Runwave

WHY

Wind turbines experience significant forces on the foundation, turbine tower, and nacelle during the turbine's life span. These forces are caused by wind, (breaking) waves, and currents. The design of offshore wind turbines is, therefore – amongst others – determined by the expected wave load during moderate or extreme weather conditions.

To determine the loads, approximations need to be made concerning the local extreme wave conditions, the conversion to individual design wave characteristics, and the computation of the forces through empirical formulations. The accumulation of uncertainties can lead to a high uncertainty margin in the design. This may lead to an under-dimensioned design, leading to longer turbine downtime due to a narrower operational window and higher maintenance costs. However, an over-dimensioned design will result in higher costs than necessary.

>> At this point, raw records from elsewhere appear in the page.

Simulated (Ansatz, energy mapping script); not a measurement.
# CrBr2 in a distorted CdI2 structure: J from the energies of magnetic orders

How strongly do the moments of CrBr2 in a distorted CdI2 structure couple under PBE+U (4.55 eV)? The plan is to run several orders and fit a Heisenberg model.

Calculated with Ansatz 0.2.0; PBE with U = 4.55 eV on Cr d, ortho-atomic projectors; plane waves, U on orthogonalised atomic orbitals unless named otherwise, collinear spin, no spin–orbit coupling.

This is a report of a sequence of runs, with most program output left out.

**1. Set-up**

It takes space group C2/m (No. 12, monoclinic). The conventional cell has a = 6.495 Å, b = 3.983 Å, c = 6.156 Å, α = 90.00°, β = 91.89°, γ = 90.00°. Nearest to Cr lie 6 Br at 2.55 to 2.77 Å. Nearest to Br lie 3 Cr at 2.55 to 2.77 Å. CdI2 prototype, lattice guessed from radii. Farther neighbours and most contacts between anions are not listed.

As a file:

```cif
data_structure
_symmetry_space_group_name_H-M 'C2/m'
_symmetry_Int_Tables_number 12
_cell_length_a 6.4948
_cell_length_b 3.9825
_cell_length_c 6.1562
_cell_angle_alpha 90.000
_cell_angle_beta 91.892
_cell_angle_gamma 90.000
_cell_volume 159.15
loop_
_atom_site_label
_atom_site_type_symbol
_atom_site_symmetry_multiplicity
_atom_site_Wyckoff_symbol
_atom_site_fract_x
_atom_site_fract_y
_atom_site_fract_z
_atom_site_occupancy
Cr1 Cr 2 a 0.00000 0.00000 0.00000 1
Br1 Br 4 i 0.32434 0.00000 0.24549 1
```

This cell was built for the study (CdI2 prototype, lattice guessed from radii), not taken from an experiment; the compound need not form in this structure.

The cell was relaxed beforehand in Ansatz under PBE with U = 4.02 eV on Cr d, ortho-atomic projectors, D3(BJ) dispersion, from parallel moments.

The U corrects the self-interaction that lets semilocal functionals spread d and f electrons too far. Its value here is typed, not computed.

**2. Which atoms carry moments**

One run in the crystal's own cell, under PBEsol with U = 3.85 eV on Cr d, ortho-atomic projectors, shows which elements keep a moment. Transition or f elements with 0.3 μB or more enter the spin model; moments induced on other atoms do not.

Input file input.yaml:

A significant source of uncertainty in new design of monopiles (e.g. larger monopile and in larger water depth) is the response behaviour of the monopile on wave loads, which can change substantially as the natural periods increase with turbine size. This increases uncertainty in both fatigue and ultimate response loads and stresses in the monopile. Furthermore, the increasing flexibility of the support structure requires a renewed understanding of the response effects of wave nonlinearity and the impact of wave slamming.

WHAT

This project aims to provide a new method to better determine wave loads on fixed offshore wind turbines due to extreme and fatigue sea states. We will expand the current purely deterministic method with a probabilistic model. This model will take into account the probability of wave loads at a specific location in the wind farm and consider local environmental and hydrodynamic conditions. We will update or, if necessary, develop new deterministic empirical formulations to determine wave loads and the resulting response loads and stresses on the structural elements. In this project, we will use the results of the WiFi 1 and WiFi 2 projects (WiFi stands for Wave impacts on Fixed turbines) where a start has already been made on this topic.

To get an impression of these projects, please have a look at a short movie of 9 years ago.

We start by determining the properties necessary to develop the probabilistic model concept. The model will establish a relationship between the probability of wave load occurrence and the final load on the monopile.

Subsequently, physical model tests and numerical simulations will be performed to investigate wave loads at a Deltares facility. The structural response of a monopile at a MARIN facility. The tests will complement the data obtained in the WiFi 1 and WiFi 2 projects. The current state of technology and trends in the field of monopiles/turbines will also be taken into account.

EXPECTED RESULTS

The result of this project will be new or improved design methods for bottom fixed turbines that take into account expected wave loads, including extreme and moderate weather conditions. The new insights will significantly increase the certainty of wave load design and limit the risks that arise from the accumulation of uncertainties within the existing design method.

The project will lead to the following supporting results:

• New design method that takes into account extreme and moderate weather conditions for both wave loading and structural response.
• Newly developed probabilistic model to estimate the probability of occurrence of a given wave load/structural response, including a case for a selected workflow (e.g. limit state function).
• Datasets from small and large-scale physical tests on wave loads and structural response on XXL and 3XL monopiles, in addition to the WiFi 1 and WiFi 2 data sets.
• New and updated empirical formulations to determine wave loading and structural response for current and future monopile foundations.

In addition, recommendations will be made in the following areas:

• Modification of existing design load cases and / or addition of new load cases to capture all relevant conditions for the final response analysis.
• Selection of suitable joint environmental conditions (wind and sea state).
• Suitable wave theories and (empirical) load models.